The show lost its editor over Cookie-gate and the BBC announced it would be introducing another weekly episode of Blue Peter in order to allow the presenters to apologise for all the show's other untruths, such as the time that Valerie Singleton once suggested a group of plump majorettes from Huddersfield might be entertaining.

My own children didn't care about Cookie or Socks because they ignored Blue Peter on the grounds that it is and always has been deathly boring. Had they realised it was jam-packed full of lies, they might have been considerably more interested.

Blue Peter, despite its porn-star name, has always been boring: the kind of parent-approved tripe that was the rubbish consolation prize when Grange Hill wasn't on.

Packed with tedious historical re-enactments, devilishly-difficult craft projects and a creepy obsession with abseiling, it was like watching homework.

If you managed to watch an entire episode of Blue Peter without at least one presenter abseiling pointlessly from a great height, you were doing well.

If you managed to watch one where no-one abseiled, made a model of the International Space Station from milk bottles, introduced an item about a group of cornet players from Herefordshire or mentioned the sodding Advent Crown, you were doing really well.

It's not for nothing that the only nostalgic clip from Blue Peter that anyone remembers is that elephant emptying its bowels on the studio floor.

When your cultural significance is measured by a steaming pile of crap, you have to start asking yourself some searching questions.

By the time I started watching Blue Peter – because it was marginally more entertaining than practising the flute or doing the washing up – there weren't even any defecating elephants to lighten the proceedings.

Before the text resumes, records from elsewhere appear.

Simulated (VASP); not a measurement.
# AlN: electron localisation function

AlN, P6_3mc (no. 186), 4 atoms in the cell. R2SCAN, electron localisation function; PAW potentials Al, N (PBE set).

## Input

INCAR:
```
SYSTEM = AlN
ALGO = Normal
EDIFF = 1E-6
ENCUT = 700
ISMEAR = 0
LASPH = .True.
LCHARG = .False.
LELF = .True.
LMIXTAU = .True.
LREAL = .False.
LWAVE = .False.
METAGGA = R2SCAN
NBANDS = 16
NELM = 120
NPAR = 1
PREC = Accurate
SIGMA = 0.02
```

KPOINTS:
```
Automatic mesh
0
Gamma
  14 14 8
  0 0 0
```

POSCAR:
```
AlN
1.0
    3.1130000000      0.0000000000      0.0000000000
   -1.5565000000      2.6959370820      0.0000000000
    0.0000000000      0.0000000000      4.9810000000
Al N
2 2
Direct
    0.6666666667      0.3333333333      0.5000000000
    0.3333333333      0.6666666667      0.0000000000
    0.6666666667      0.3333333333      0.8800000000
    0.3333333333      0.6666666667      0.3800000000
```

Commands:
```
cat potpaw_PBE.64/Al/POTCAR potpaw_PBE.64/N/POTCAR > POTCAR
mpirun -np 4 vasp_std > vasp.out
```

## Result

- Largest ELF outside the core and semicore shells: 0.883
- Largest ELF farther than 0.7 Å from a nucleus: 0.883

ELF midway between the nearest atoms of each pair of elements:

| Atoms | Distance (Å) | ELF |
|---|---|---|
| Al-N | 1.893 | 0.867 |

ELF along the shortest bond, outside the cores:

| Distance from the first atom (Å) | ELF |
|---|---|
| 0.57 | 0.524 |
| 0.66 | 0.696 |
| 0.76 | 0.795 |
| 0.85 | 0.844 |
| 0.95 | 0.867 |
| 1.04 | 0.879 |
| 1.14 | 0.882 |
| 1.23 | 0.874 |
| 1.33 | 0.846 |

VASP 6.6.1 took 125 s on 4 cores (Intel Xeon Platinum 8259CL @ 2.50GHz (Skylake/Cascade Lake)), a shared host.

The most exciting it got was when Simon Groom said: 'what a lovely pair of knockers!' when admiring the sexy door furniture on Durham Cathedral and frankly, children cannot survive on boob jokes alone.

No one who had an ounce of cool to wring from their bodies liked Blue Peter.

When someone won a BP badge for sending in a suggestion about shredded newspaper being a suitable alternative for straw in Freda the tortoise's hibernation box, it got read out in assembly and the child in question was shunned for weeks.